Some appliances, such as air conditioning systems, may be capable of operating on 50Hz power, so you can run these systems directly on shore power while running other frequency- and voltage-sensitive devices on the inverters.

This approach has several advantages:

  • Most boats will have at least one inverter installed for use at anchor when not running the generator, so at least some part of the system may already exist on board. If the inverter is a combination charger/inverter, it is possible to install a separate charger and disable the charger part of the inverter/charger so that it never attempts to pass through power with an inappropriate frequency.
  • Assuming there’s sufficient power available in your battery bank and your inverters are sufficient to handle your onboard AC requirements, the line voltage and frequency on board will be impervious to voltage or frequency fluctuations in the shore power.
  • This system can be used seamlessly without AC power interruption whether you’re plugged into shore power or not. Of course, you’ll have to charge the batteries sooner or later, either with battery chargers that can handle the local shore power or by running your generator.

The disadvantages include:

  • This system is a bit less efficient than other approaches because you have the inefficiency of the battery charger and the inverters combined.
  • Large inverters or multiple inverters may be required for higher power loads.
  • While loads that run on the inverter are protected from line voltage fluctuations and other anomalies in the shore power, any loads that run directly on the shore power (via the isolation transformer) are still subject to the vagaries of shore power fluctuations. A boost function in the isolation transformer can take care of some of this, but it won’t provide full protection from spikes and over-voltage conditions.

SHORE POWER CONVERTERS

Several companies produce specialty shore power converter devices that are specifically designed to accept a wide variety of shore power frequency and voltage and convert it to a constant voltage and frequency for use on board. The converters accept the AC input from shore power and convert it to DC power internally. Then, a built-in high-efficiency inverter takes the DC power and creates your desired AC output voltage and frequency.

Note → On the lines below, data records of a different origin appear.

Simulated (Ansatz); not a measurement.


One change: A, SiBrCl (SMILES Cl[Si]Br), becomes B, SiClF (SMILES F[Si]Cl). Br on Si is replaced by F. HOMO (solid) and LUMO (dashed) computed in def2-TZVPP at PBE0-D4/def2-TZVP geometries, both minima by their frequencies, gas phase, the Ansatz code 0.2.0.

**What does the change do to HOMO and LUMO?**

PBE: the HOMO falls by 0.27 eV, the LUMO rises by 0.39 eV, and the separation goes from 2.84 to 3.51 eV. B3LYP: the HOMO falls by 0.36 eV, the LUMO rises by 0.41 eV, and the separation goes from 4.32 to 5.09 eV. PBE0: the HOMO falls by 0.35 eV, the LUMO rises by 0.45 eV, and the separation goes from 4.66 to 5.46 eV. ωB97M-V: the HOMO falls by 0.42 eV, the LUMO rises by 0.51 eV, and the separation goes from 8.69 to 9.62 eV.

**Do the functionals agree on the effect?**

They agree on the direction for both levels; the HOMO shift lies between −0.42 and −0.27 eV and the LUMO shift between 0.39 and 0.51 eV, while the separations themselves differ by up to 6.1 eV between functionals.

Initially, these units were only practical on very large yachts with large power requirements and equally large budgets. However, in recent years shore power converters have come down in size and cost, and microprocessor technology makes them increasingly intelligent. Some are even able to automatically start generators when input shore power fails or falls below certain thresholds, and automatically restart themselves when shore power is restored after a failure.

 They’re still not cheap, but converters offer the most flexible universal power conversion option. Typically, shore power converters will accept a wide variety of input voltages from about 170 volts to nearly 500 volts and input frequencies from about 40Hz to 70Hz. The output frequency and voltage are usually fixed and configured at the factory.

Converters handle all three of the main shore power variables: frequency conversion, converting the nominal line voltage to a stable desired voltage, and isolating onboard systems from voltage fluctuations in the shore power. In addition, most have built-in isolation, so they provide the same safety and galvanic-corrosion protection as an isolation transformer.

The advantages of the converter solution are:

  • A shore power converter provides the most robust and efficient means of converting a wide variety of shore power to a stable AC power source that is compatible with your onboard equipment. It protects onboard equipment from virtually all types of shore power anomalies, including under- and over-voltage conditions and spikes that are common in some areas of the world.
  • There’s minimal risk of damaging onboard equipment and systems by plugging into incompatible shore power, since the converter will handle most shore power configurations you’ll find worldwide. If the input power is within the voltage and frequency range for the converter, it will generate a stable output as the desired voltage and frequency. Otherwise, it will not start at all.
  • The shore power converter provides the same isolation benefits and voltage-boost capability of an isolation transformer, in addition to its power conversion functions.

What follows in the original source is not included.